Rhizomatic Learning - The Practical Guide

Well, it's week 6, the last week of #rhizo15 that Dave will host. The topic of this week brings us back to the original topic of this rMOOC: A practical guide for Rhizomatic Learning. It's hard to really come up with something that encompasses the meaning and approaches  to rhizomatic learning  - heck, I am only now starting to "understand" it and I've only been really thinking about it for 18 months.  Sure that was that brief exposure in Change11, but that almost doesn't exist in my mind.

I started off thinking that in #rhizo15 I would finally be able to read an engage with Deleuze & Guattari and their book a thousand plateaus, but that didn't quite happen. I was deep in the thick of it with my second doctoral course (end of first year, yay!) when the #rhizo15 started, then I was working on a #rhizo14-related project with fellow "classmates" from #rhizo14 on Actor-Network Theory, so I ended up starting to read Latour, and now we're at the end of of #rhizo15, so no D&G this year.  Oh well. Foiled Again! ;-) I do wonder who engaged with D&G in #rhizoDG this year - maybe Aras knows!

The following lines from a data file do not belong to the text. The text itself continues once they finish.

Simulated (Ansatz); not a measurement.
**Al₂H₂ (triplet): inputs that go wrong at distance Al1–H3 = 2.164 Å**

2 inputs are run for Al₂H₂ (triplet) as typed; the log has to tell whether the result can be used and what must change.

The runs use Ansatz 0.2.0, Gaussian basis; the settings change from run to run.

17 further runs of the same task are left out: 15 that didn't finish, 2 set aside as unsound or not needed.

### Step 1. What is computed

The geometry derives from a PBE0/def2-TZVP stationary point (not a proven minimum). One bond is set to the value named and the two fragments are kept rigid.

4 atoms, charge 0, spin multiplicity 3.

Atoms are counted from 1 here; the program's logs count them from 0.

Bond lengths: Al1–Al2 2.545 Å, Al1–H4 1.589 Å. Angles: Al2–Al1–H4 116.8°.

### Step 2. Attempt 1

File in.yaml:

So, what would I tell someone about teaching rhizomatically?  I would say that first you'd start with a topic and let your learners explore the topic.  Engage in it but don't be preachy.  Also, design your course so that there are a few weeks left at the end where the "lunatics" can run the asylum, sort of like how we did in #rhizo14.  I think that two of the bigger hurdles in implementing rhizomatic learning in higher education are the following:
  • How do learners "cope" or deal with their new-found "freedom". Many learners expect to be lead, sort of like that Lisa Simpson GIF that was posted early on in #rhizo15.  How do you help learners acclimate to this "open" environment?  Also, how do you deal with preparing learners for this?  I think that it would not be a stretch to say that most people who made it through to the end of both #rhizo4 and #rhizo15 are people who are (at the very least) determined, curious, stubborn, and can deal with ambiguity (and some of them can have fun while doing this). Institutionalized learners don't necessarily have this (think 1984 Apple ad and people sitting in neat little rows). How do you prep learners for this "revolution"? It's not fair to them to dump them on the deep end of the pool.
  • How do you assess the learning that is happening in the course? I know that we have independent studies as examples of how to assess learners in an emerging environment, but how do you deal with 10-15 different assessments in a fair manner.  Is fairness or sameness something we should be striving for in a rhizome or not?  Are fairness and sameness the same?

In the end, no matter what the intention of the designer and the course instructor (Dave in this case), the rhizome will find its own way! It seems that the thing to train both learners and instructors is how to deal with uncertainty.